Because of a long-planned trip to England, I was unable to attend the memorial to Michael Rosenthal or to join my voice with those who said so many wonderful and completely true things about him in the edition following his death. I correct that situation now by writing the column I had hoped to never write.
Without Peggy Clifford, the first editor of The Mirror, I would have never had this column or worked for Michael Rosenthal. Mike would understand that my tribute to him begins with a deeply felt thank-you to Peggy for what continues to be one of the most satisfying experiences of my adult life; the writing of this op-ed piece every week since 2002. Peggy and Mike didn’t always see things the same way, and yet they did because they both loved this city of Santa Monica.
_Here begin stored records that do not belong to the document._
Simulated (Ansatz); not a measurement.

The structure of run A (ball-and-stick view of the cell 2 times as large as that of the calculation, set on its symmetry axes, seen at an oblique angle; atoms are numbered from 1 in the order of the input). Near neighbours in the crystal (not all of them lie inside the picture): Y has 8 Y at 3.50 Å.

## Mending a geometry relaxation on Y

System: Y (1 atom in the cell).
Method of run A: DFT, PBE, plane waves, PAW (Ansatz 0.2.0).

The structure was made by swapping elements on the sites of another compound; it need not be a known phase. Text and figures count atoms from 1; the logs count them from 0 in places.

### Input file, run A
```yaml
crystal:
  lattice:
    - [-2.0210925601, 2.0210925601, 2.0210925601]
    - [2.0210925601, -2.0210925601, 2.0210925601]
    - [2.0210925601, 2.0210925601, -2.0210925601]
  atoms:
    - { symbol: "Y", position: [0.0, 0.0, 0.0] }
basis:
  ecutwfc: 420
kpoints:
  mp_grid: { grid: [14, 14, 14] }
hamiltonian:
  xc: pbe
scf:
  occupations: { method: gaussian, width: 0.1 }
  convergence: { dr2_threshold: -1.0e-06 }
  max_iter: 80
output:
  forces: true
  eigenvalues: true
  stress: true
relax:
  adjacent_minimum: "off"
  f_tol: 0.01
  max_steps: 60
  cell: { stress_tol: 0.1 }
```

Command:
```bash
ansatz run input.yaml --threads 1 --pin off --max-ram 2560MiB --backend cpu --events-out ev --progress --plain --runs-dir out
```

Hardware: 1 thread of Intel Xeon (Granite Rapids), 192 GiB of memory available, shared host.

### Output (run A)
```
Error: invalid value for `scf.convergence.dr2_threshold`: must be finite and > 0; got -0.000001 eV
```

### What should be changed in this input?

Every single day, as his illness steadily kicked back at him, Mike was writing the book on courage and guts. He was battling for more time with his family and as he told me more than once… more memories for both him and his son. You have lunch with a guy who describes traveling to far away places to have exotic treatments in an effort to add more days to his life with his loved ones and your own problems begin to embarrass you. Adult education, the real kind… moves in mysterious ways. Across the table, through the blur of your self-involvement and on into your heart. And thus did Mike Rosenthal become a teacher.
I don’t think he was even cognizant of this precious thing he was doing for all of us, because he was still completely preoccupied with The Mirror and what it could do. Owning and publishing The Mirror was a way Mike could write his life, something that many of us attempt to do with various classes and books and eastern disciplines. Instead of all that, Mike printed a newspaper that was him. The connectivity he felt to other businessmen and the movers and shakers of the city of Santa Monica was beautifully and precisely drawn by means of a small newspaper that many would walk past as copies sat waiting in a pile. But he knew that you, dear reader, would not walk by. And so he kept at it until that last sunrise that he viewed from his home. You were reading The Mirror, so Mike kept publishing it. And because of that, you also had a relationship with Mike.
So let’s talk about that relationship, and what we’re going to do about it to honor Michael Rosenthal. First of all, if you’re reading this column it means you’re about a third of the way through the paper. Keep going. Read all the great stuff still to come. Take note of how Mike worked to make this paper well-rounded and fill it with things like local sports so that it was a real paper of Santa Monica news and not a “shopper” filled with coupons. Do the crossword puzzle, because I swear Mike loved knowing that people did the crossword puzzle. Take the next five minutes you were going to spend playing with your phone or your Blackberry and finish reading this newspaper.
Then tell other people that you often pick up The Santa Monica Mirror and that you read it. Don’t be a closet Mirror fan. Come out, baby! We need you to walk the walk. Newspapers are getting killed like frogs on a rainy stretch of highway. Pick up The Mirror and walk around with it. Use it to gesture or to perhaps gently discipline your pet. But have it with you. Be seen with it. Cite from it when discussing local events. Dare I say, be proud of it. Because there was a great guy that worked like crazy and put his resources on the line so that you could have it.
Every so often Mike took heat from people about this column, and there’s a possibility that more than once it didn’t help advertising sales that I had just been critical of some new improvement or new plans by the city. Mike knew perfectly well that as a comedy writer I could have given him a happy smile, oh those crazy tourists, grin-and-bear-it piece every week. But he defended that I wanted to do more, and he stood up for me. Much as I appreciated all that at a personal level, I don’t think it was ever about me. Because they–whoever “they” might be–were going after the paper. Mike’s paper. The Mirror and Mike were one.
The things that really matter often occur to us too late. We have thoughts we want to share with a parent about a generous and caring gesture that they made years ago. But we can’t because now they’re gone. And so it is that while I tried at least once a year to write something that would indicate to Mike how much I loved my job, I know now that I should have just said it to him a hundred times over when I had the chance. I should have written this entire piece six months ago and then read it aloud to him over lunch. But we didn’t get to that. Maybe because Mike was talking… about all the things he wanted The Mirror to do. Mike… I love my job. Thank you. And there’s this other thing we should have told you, boss: We love you, too.